I am so excited for you to spend the next year in the”Catholic Bible.” Before you begin, let me explain first what makes a Catholic Bible a Catholic Bible.
Quite simply, an intact Bible meaning it contains all 73 Books of the Bible. These Bibles will be labeled Catholic Bible or will say, “with Deuterocanonicals/Apocrypha.” From EWTN, “In 1534, Martin Luther translated the Bible into German. He grouped the seven deuterocanonical books of the Old Testament under the title “Apocrypha,” declaring. “These are books which are not held equal to the Sacred Scriptures and yet are useful and good for reading.” Luther also categorized the New Testament books: those of God’s work of salvation (John, Romans, Galatians, Ephesians, I Peter, and I John); other canonical books (Matthew, Mark, Luke, Acts, rest of Pauline epistles, II Peter, and II John); a non-canonical books (Hebrews, James, Jude, Revelation, and books of the Old Testament).

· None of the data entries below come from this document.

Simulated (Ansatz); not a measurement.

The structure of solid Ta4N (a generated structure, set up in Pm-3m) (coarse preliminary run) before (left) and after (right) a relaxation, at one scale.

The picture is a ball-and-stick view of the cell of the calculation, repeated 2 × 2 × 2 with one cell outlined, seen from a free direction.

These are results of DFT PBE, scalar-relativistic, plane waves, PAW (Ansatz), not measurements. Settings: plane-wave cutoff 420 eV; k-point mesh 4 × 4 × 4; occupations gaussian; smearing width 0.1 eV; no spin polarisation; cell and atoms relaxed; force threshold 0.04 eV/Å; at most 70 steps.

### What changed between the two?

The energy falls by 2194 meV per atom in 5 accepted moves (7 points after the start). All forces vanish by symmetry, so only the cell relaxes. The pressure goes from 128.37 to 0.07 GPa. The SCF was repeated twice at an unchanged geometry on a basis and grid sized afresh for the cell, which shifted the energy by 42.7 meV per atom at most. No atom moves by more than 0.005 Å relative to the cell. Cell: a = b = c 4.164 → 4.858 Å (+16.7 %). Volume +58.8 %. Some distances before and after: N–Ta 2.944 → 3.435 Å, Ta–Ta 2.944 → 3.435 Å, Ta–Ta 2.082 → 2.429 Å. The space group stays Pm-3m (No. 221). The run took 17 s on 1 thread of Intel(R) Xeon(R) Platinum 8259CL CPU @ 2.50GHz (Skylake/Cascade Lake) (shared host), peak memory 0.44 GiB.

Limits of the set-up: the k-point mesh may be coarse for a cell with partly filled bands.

Many Church historians speculate that Luther was prepared to drop what he called the “non-canonical books” of the New Testament but refrained from doing so because of possible political fallout. Why Luther took this course of action is hard to say. Some scholars believe Luther wanted to return to the “primitive faith,” and therefore accepted only those Old Testament books written in Hebrew originally; others speculate he wanted to remove anything that disagreed with his own theology. Nevertheless, his action had the permanent consequence of omitting the seven deuterocanonical books of the Old Testament in Protestant versions of the Bible.”
Even though Martin Luther grouped and then eventually removed seven Books of the Bible, he still thought they were of some value to be read, “These books which are not held equal to the Sacred Scriptures and yet are useful and good for reading.”